One's own place, it is often said, is better seen from a distance. Not surprisingly then, Siwes's work made since his recent return to Australia from a year in Europe (undertaking postgraduate study in London), addresses the typical antipodean theme of the relationship between here and there. If generally Australians and the British agree on the stark differences between the two places, Siwes detects uncanny resemblances - a doubling or echoing alluded to in the title of this exhibition.

Siwes is a master of the uncanny. Lit by a haunting metaphysical light, his dark night images of deserted zones are exemplars of the unhomely. This eerie atmosphere, a trademark feature of Siwes's photography, was first perfected by turn of the (previous) century Symbolist painters such as Bocklin (e.g. his immensely popular Isle of the Dead). As if time-travelers from another era, the ghost like figures in Siwes's photographs appear before us like messengers we cannot hear. Indeed, given their persistent Victorian and Edwardian settings, Siwes's photographs recall the spirit photography of these times, in which spirits of the dead called up in séances were photographed for their grieving relatives. However Siwes does not photograph the ghosts of relatives, but the shadowy after-life of history – or more accurately, of Siwes's own historical consciousness. Acutely aware of his Aboriginal/Dutch descent and the global migrations and histories it implies, he is burdened by a corrosive (rather than affirmative) history; and this melancholy fate sets the mood of his artworks.

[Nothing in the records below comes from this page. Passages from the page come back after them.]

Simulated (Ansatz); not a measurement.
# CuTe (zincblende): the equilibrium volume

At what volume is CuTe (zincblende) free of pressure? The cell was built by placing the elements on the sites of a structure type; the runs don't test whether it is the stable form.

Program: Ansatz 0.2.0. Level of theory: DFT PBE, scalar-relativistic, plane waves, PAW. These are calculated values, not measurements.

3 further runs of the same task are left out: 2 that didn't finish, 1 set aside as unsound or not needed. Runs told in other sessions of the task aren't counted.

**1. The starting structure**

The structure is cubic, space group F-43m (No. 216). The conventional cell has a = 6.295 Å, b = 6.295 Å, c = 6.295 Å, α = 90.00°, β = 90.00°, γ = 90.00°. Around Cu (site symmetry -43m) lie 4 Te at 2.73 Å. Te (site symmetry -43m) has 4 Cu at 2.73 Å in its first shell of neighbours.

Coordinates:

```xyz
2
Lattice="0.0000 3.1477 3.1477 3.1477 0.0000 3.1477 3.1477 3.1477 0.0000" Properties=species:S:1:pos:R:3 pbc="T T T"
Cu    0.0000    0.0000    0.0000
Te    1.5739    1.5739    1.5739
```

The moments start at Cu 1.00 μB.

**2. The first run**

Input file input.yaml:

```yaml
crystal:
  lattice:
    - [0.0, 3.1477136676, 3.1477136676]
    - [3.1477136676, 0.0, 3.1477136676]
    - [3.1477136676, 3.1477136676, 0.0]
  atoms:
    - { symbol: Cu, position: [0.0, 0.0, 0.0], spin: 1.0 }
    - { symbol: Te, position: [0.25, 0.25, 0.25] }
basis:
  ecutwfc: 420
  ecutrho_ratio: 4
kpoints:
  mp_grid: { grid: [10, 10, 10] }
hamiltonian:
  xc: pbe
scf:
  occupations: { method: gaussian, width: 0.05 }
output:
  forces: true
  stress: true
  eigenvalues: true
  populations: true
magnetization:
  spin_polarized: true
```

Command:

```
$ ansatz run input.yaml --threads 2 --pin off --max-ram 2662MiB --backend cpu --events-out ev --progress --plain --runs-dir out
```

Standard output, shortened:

Like Bennett, Siwes is a 'history painter' (in the traditional art historical sense of the term); though unlike Bennett Siwes adheres more strictly to its original neo-classical premise. His work seems preoccupied by the neo-classical legacy of Australian colonialism. Despite the often modern dress of his models, the setting is invariably the turn of the century neo-classical style of Australian Federation architecture, and particularly its more stolid institutional manifestations that still dominate the city of Adelaide where he grew up and lives. The classicism of his images goes beyond the architectural setting. The strong perspectival space, along with the stark dramatic chiaroscuro and stiffly posed figures, recall the more austere traditions of Renaissance classicism. If Bill Henson is the Rubens of contemporary Australian photography, Siwes is its Poussin.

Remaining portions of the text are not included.